Quia [Vulg. Propterea] ecce ego [Vulg. dies veniunt, et] visitabo super sculptilia Babylonis, et omnis terra ejus confundetur, et universi interfecti ejus cadent in medio ejus. Et laudabunt super Babylonem cæli et terra, et omnia quæ in eis sunt.
Quoniam [Vulg Hæc dicit Dominus exercituum:] Murus Babylonis ille latissimus suffossione suffodietur, et portæ ejus excelsæ igni comburentur, et labores populorum ad nihilum, et gentium in ignem erunt, et disperibunt.
Nunc autem videbitis in Babylone [Vulg. Babylonia] deos aureos et argenteos, et lapideos et ligneos, in humeris portari, ostentantes metum gentibus.
Vos itaque timete Dominum Deum vestrum: et [Vulg. Sed Dominum Deum vestrum timete, et… vos]
cavete, [Vulg. Videte ergo] ne et vos, alienigenis similes facti simulacra [Vulg. similes efficiamini factis alienis, et] metuatis, et metus vos capiat in ipsis. [Vulg. inter eos,] videntes turbas gentium [Vulg. Visa itaque turba] ante, et retro [Vulg. de retro et ab ante,] adorantes Idola. Sed semper [Vulg. om.] dicite in corde vestro [Vulg. cordibus vestris]: Te oportet adorari, Domine. Angelus enim meus vobiscum est.
Dicit Dominus.


[English not adjusted to match divergences of Ambrosian text]
Thus saith the Lord God.
For the sins that you have committed before God, you shall be carried away captives into Babylon by Nabuchodonosor the king of Babylon. And when you are come into Babylon, you shall be there many years, and for a long time, even to seven generations: and after that I will bring you away from thence with peace.
Therefore… I will visit the idols of Babylon: and her whole land shall be confounded, and all her slain shall fall in the midst of her. And the heavens and the earth, and all things that are in them shall give praise for Babylon.
That broad wall of Babylon shall be utterly broken down, and her high gates shall be burnt with fire, and the labours of the people shall come to nothing, and of the nations shall go to the fire, and shall perish.
But now, you shall see in Babylon gods of gold, and of silver, and of stone, and of wood borne upon shoulders, causing fear to the Gentiles.
But fear the Lord your God, and
Beware therefore that you imitate not the doings of others, and be afraid, and the fear of them should seize upon you. But when you see the multitude behind, and before, adoring them, say you in your hearts: Thou oughtest to be adored, O Lord. For my angel is with you:
Saith the Lord.


Joshua said...

Psalmellus. (Ps. 82, 19 & 3; cf. Ps. 9, 21)
Sciant gentes, quoniam nomen tibi Deus: tu solus altissimus * super omnem terram.
V. Quoniam ecce inimici tui sonuerunt: et qui te oderunt, extulerunt caput * super omnem terram.

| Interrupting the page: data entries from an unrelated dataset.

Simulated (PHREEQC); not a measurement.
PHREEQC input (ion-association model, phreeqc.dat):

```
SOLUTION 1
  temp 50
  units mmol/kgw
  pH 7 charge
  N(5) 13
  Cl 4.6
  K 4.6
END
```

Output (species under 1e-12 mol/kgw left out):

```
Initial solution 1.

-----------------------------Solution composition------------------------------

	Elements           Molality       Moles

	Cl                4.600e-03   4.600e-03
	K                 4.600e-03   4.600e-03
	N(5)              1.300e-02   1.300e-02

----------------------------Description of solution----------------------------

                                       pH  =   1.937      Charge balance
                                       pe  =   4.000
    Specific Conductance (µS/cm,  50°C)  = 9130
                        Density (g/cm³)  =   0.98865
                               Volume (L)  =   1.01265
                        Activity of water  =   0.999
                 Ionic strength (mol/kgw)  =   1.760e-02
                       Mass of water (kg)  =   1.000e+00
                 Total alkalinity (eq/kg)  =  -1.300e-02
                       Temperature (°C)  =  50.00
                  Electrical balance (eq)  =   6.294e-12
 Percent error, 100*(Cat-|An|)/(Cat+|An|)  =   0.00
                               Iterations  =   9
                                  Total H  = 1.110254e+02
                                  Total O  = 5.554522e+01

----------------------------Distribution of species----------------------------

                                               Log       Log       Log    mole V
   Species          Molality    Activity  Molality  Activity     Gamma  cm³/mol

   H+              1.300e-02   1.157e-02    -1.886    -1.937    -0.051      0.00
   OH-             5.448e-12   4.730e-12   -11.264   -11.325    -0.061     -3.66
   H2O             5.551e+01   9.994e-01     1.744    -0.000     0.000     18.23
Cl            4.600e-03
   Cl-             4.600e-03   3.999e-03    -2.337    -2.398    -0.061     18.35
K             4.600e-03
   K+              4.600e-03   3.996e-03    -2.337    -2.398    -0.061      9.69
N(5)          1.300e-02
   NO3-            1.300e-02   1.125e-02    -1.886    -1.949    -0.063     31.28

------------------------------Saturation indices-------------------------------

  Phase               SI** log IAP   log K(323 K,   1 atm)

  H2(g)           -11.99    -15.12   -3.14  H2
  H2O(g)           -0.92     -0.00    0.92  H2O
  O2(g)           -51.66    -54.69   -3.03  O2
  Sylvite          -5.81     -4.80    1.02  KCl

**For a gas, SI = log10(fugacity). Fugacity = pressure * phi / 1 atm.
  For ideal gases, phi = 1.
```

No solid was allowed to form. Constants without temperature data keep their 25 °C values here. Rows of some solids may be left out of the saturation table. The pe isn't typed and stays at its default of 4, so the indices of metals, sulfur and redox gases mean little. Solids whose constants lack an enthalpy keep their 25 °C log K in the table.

[Let the Gentiles know, for God is thy name: thou alone art the Most High * over all the earth.
V. For lo, thy enemies have made a noise: and they that hate thee have lifted up the head * over all the earth.]

Hallelujah, hallelujah.
V. Jubilate Deo omnis terra: psalmum dicite nomini ejus. (Ps. 65, 1-2)

[V. Shout with joy to God, all the earth: sing ye a psalm to his name.]

Antiphona post Evangelium. Dan. 6, 26 (cf. Bar. 3, 36; Ps. 47, 15; 36, 18)
Hic est Deus noster, vivens in sæcula: et regnum ejus non æstimabitur: et potestas ejus in æternum erit.

[This is our God, living for ever: and his kingdom shall not be be accounted of, and his power shall be for ever.]

Offertorium. (Cf. Deut. 32, 37-38)
Ubi sunt nunc Dii eorum, in quibus confidebatis in eis? quorum ádipem sacrificiorum edebatis, et bibebatis vinum libationum eorum? Surgant nunc, et ádjuvent vos, et fiant vobis protectores.

[Where are now their gods, in whom you put confidence in them? the fat of whose sacrifices you ate, and the wine of their libations you drank? Let them arise now, and help you.]

Confractorium. (1 Paral. 29, 11 & 12; cf. Esth. 14, 14, etc.)
Tua est potentia, tuum regnum, Domine: tu es super omnes deos: libera nos in manu tua.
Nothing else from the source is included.